Let’s Agree to Disagree with Those Other People: The Stifling of Meaningful Dissent Online

A recent study from Pew that’s getting a lot of attention suggests that social media use is contributing to a dynamic in which people are afraid to express opinions that might dissent from what appears to be the majority consensus both on and offline. It appears as though Facebook, Twitter, and other social media lead people to be afraid to disagree out loud both on these platforms and in real life.

The pushback against this that I’ve heard amounts to some version of this: “That can’t be true, people are arguing all the time online!” This anecdotal observation means, I suppose, that the study is bunk.

But I don’t think so. Believe me, I understand that there is a lot of disagreeing and arguing and dissenting online. But I think it’s largely between networks of people as opposed to within them. Perhaps the most obvious example from my own skepto-atheist experience is the nightly volley of tweets between atheists and religious believers, where each side is batting debate points back and forth over the answer to Life, the Universe, and Everything.

But these aren’t friends or amiable acquaintances having a thoughtful disagreement. These are people who are more or less strangers to each other, shelling one another with 140 characters’ worth of theological (or atheological) rhetoric.

No one in these debates need muster the courage to stand against the prevailing opinion of the crowd, as everyone knows where everyone stands before the argument even begins. The same can be said for much of what passes for “debate” online. Liberals versus conservatives is an easy example. If progressive activist X gets into a Twitter tit-for-tat with religious right crusader Y, it’s not an act of bravery on either participants’ part, but a chance to showboat. And that’s fine.

Someone who has a disagreement within their own circles, though, does face a tougher situation than they might have in the days before social media omnipresence (and near-omniscience). If someone has a different political point of view on a certain issue from most of their friends, it can take a little steeling of the spine to bring it up, and for most of recent history, this could be confined to a conversation among friends at a party or over drinks. If there was blowback or discomfort, the blast radius was limited to a few folks and in an isolated occasion.
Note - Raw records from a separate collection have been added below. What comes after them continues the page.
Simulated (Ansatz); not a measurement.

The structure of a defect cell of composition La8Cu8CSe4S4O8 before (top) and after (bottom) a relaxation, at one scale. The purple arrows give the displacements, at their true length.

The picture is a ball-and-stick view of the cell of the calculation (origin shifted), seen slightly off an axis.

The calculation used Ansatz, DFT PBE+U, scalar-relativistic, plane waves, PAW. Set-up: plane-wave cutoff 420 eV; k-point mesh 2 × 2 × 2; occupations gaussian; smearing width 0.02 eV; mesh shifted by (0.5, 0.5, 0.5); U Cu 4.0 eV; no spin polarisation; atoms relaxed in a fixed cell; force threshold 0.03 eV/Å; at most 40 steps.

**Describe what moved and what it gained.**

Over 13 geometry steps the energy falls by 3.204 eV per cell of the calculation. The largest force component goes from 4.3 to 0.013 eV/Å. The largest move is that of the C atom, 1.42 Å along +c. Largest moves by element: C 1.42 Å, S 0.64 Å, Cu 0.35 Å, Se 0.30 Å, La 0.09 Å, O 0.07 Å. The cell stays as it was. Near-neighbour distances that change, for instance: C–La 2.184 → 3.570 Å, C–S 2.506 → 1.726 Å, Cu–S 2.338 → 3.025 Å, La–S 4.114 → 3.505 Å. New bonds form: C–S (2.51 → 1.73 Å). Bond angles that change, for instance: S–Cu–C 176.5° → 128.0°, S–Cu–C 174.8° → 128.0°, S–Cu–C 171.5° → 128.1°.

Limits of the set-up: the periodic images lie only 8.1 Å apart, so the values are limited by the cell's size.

Today, however, say something that doesn’t jibe with your circle’s line of thinking on a touchy subject, and you can expect all hell to rain down upon you from friends, friends-of-friends, and anyone else whose social Venn diagram even slightly butts up against theirs. Depending on the subject and the opinion in question, the reaction can be intense, hostile, overwhelming, and ultimately silencing. I know this phenomenon has made me rather hesitant, which is part of what made it so difficult to post my previous article, as it dissented with what many of my friends believed (apparently very strongly). As of this writing I still haven’t even tweeted out the link myself.

And where it really gets interesting is how this spills over into meatspace. Give it a moment’s thought, and you can see how the stultification of dissent online can effect one’s in-person interactions. Everyone you know in real life is probably also connected to you online, and will more or less instantly become aware of any meaningful disagreements on sensitive issues, as well as aware of the torrent of pushback one receives online as a result. Your real-life friends, in other words, will both know you think differently about something and see how you’re being pilloried for it. This, I can imagine, makes both parties – the dissenter and the members of their networks – dubious about the wisdom of opening one’s mouth. Plus, any dissent aired solely in meatspace can quickly find its way online by way of someone else’s reporting of it.

At the same time, the social rewards of being part of a cohesive group with a strongly-held, identical opinion on an issue are also apparent. You are safe within your own camp to lob snark, sarcasm, talking points, or missives of righteousness to the opposing camp (which is equally cohesive) or at some other poor sucker who was damn fool enough to disagree with his of her friends. If they still are friends, because of course they now hold the wrong opinion about a Very Important Issue.

Freddie deBoer recently noted how this phenomenon spoils online discourse, not just in debate, but in all manner of expression:

The elite internet is never worse– never– than when the people who create it decide that so-and-so is just the worst. When everybody suddenly decides that someone is a schmuck, it leads to the most tiresome and self-aggrandizing forms of groupthink imaginable.

So yes, there is plenty of argument online. But actually relatively little open disagreement. The disagreement most people who sneer at this study are observing is really just agreement on the position that those other people (or that one poor dumb bastard) on the other side are wrong.

It’s people, astride very tall horses, agreeing at other people.